Then $$\alpha = e^{\large \frac{\Delta_1}\Delta} \approx 9.170465,\quad \beta = -\dfrac{\Delta_2}\Delta \approx 0.504086,$$ $$d_h(\alpha, \beta) \approx 0.001295,\quad d_g(\alpha, \beta)\approx 0.355863.$$

Results of the calculations, which are shown in the table $(2),$ confirm obtained parameters values.

$\color{brown}{\textbf{Orthogonal projections approach}}$

The method of orthogonal projections is used to solve problems of large dimension. The essence of the method for the source data is that the parameters of the linear model are calculated one by one.

The already selected dependences should be subtracted.

In the given case, the data after first stage has not essential correlations. Linear approximation of the difference $r_i = g_i - g(t_i)$ in the form of $$r_i = -0.043425+0.014987 t$$ gives $d_r = 0.349557$.

$\color{brown}{\textbf{Via the gradient descent.}}$

Obtained solution via linear model is not optimal for the discrepancy in the form of $$d_g(\alpha,\beta)=\sum\limits_{i=1}^7\left(\dfrac{100}{1+\alpha e^{-\beta t_i}} - g_i\right)^2.$$

To verify the orthogonal projections approach, can be used the gradient descent method.

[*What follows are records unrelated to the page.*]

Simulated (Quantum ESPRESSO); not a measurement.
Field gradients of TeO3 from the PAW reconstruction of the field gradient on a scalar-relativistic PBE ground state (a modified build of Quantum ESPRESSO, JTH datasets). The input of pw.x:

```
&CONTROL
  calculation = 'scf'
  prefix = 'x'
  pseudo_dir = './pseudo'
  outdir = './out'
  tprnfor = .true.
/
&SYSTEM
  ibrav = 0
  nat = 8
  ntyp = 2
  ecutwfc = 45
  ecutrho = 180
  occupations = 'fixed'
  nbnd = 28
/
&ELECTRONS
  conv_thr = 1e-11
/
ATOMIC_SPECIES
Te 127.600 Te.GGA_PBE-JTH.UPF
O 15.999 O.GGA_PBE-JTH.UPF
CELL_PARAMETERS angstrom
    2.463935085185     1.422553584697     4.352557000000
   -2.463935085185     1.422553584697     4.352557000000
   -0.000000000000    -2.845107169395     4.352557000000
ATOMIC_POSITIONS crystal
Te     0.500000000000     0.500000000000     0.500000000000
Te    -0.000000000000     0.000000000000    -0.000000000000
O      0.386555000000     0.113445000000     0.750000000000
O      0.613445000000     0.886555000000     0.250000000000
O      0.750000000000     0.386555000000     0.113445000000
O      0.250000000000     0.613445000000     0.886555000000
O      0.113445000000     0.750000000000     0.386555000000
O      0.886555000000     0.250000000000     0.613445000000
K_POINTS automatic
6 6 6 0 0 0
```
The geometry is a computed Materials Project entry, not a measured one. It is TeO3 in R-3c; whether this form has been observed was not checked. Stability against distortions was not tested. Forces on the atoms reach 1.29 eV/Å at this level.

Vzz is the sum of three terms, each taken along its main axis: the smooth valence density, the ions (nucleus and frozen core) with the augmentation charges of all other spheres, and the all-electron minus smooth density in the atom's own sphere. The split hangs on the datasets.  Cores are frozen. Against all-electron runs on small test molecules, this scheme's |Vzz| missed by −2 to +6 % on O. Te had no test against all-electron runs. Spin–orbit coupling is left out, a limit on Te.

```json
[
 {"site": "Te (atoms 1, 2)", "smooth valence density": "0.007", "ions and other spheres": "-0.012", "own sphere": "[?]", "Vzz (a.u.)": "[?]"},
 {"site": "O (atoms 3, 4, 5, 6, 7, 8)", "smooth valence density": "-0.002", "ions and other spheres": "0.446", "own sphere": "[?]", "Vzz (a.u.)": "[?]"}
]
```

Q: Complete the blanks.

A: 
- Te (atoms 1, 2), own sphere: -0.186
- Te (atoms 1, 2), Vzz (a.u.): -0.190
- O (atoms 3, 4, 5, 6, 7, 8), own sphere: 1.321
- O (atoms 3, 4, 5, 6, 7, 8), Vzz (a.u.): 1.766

Really, the gradient is $$\binom uv = \left(\begin{matrix} \dfrac {\partial d_*}{\partial \alpha}\\[4pt] \dfrac{\partial d_*}{\partial \beta}\end{matrix}\right) = 200\left(\begin{matrix} -\sum\limits_{i=1}^7 \dfrac{e^{-\beta t_i}}{\left(1+\alpha e^{-\beta t_i}\right)^2} \left(\dfrac{100}{1+\alpha e^{-\beta t_i}} - g_i\right)\\[4pt] \sum\limits_{i=1}^7 \dfrac{t_ie^{-\beta t_i}}{\left(1+\alpha e^{-\beta t_i}\right)^2} \left(\dfrac{100}{1+\alpha e^{-\beta t_i}} - g_i\right) \end{matrix}\right),$$ $$\binom uv =\frac1{50}\left(\begin{matrix} \sum\limits_{i=1}^7 e^{-\beta t_i}g^2(t_i)r_i \\[4pt] -\sum\limits_{i=1}^7 t_i e^{-\beta t_i}g^2(t_i)r_i \end{matrix}\right) =\binom{0,26390}{-2.32907}\not=\binom00.$$

Optimization get for the difference $\Delta d_r = -0.000223$ gives $$\binom{\alpha_1}{\beta_1} = \binom{\alpha}{\beta} +\binom{\Delta\alpha}{\Delta\beta} = \binom\alpha\beta + \Delta d_r\binom uv\approx\binom{9,170406} {0,504605}.$$ Then $$d_g(\alpha_1,\beta_1) \approx 0,349343,\quad \operatorname{grad} d_g(\alpha_1,\beta_1) = \dbinom{-0,036480}{-0,081239}.$$

The data in the table $(2)$ confirm the same estimation accuracy.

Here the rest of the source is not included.